Thursday, January 29, 2015

Tapestry

I imagine our lineage as a large tapestry-- huge in fact.  It has yet to be hung up in a castle or mansion, because it's a work in progress.  Last year, I finally found the room it is housed in and added myself to the list of people weaving it.  There is a thread for every single soul attached to it, recognized or not.
Much of the work to make the tapestry has already been accomplished.  As soon as I walked in to the room I saw that.  On my dad's side, the stitches are tightly woven, with nary a weak spot or hole.  I've tried getting in there and wiggling around, but have found little success in finding spots for new threads.  So, I do what I can to strengthen the weave that is there.
My mom's side, however, is still in its inception.  I've got to say that it's a lot of fun to work there, moving my mouse like a shuttlecock, in and out, pulling the threads through, finding new threads and adding them to the picture.  Most of my work is off to the side--  I'm sure my link is pretty tenuous, but I do the work anyway, because it's got to be done.  I frequently pray that someone will find all my little green arrows and be so excited because they hit a jackpot.
I got so I had to stop adding all of the names that I found to my temple ordinance list, because I simply won't have the time to get it all done myself.  I've already got something like 130 ordinances that need doing.  We've been plugging away at it.  Between our ward temple nights and Dan's calling which involves him attending all other wards' temple nights, we are making a dent.  It's a dent that feels good to make.
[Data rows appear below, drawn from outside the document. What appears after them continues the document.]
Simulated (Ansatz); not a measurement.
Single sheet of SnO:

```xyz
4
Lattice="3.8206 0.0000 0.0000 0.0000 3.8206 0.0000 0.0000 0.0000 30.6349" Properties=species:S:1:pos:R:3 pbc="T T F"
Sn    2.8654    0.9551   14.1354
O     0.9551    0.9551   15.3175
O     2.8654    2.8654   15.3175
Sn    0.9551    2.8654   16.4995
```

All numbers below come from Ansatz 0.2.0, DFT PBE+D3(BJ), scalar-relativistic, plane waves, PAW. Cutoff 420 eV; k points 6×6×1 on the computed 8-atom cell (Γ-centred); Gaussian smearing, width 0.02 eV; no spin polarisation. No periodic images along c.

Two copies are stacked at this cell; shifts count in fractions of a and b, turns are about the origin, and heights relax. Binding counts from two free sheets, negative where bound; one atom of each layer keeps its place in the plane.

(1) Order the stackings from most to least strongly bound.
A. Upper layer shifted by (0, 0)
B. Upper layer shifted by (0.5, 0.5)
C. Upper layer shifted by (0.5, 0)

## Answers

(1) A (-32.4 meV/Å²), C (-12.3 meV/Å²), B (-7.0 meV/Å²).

I imagine this tapestry filled with my own personal threads.  I imagine it filled with my bright green threads, patching up little holes here and there, bringing in new patterns.  I take this tapestry personally.
That's why my heart broke when I saw a hole in it yesterday where there shouldn't have been.  I can't say it suddenly appeared there, since there has been weakening to the branch over the last few years.  It fills me with sadness that this was one of my favorite branches and I'm watching it be hewn down by the very people who should be concerned with it's growth.  There are days when I lament that we no longer use sack cloth and ashes to display our grief.  I want to rail.  I want to shake people.  I want them to see what they have done and hold themselves accountable.
I think today I need to spend some more time tying those ties that bind in my own family.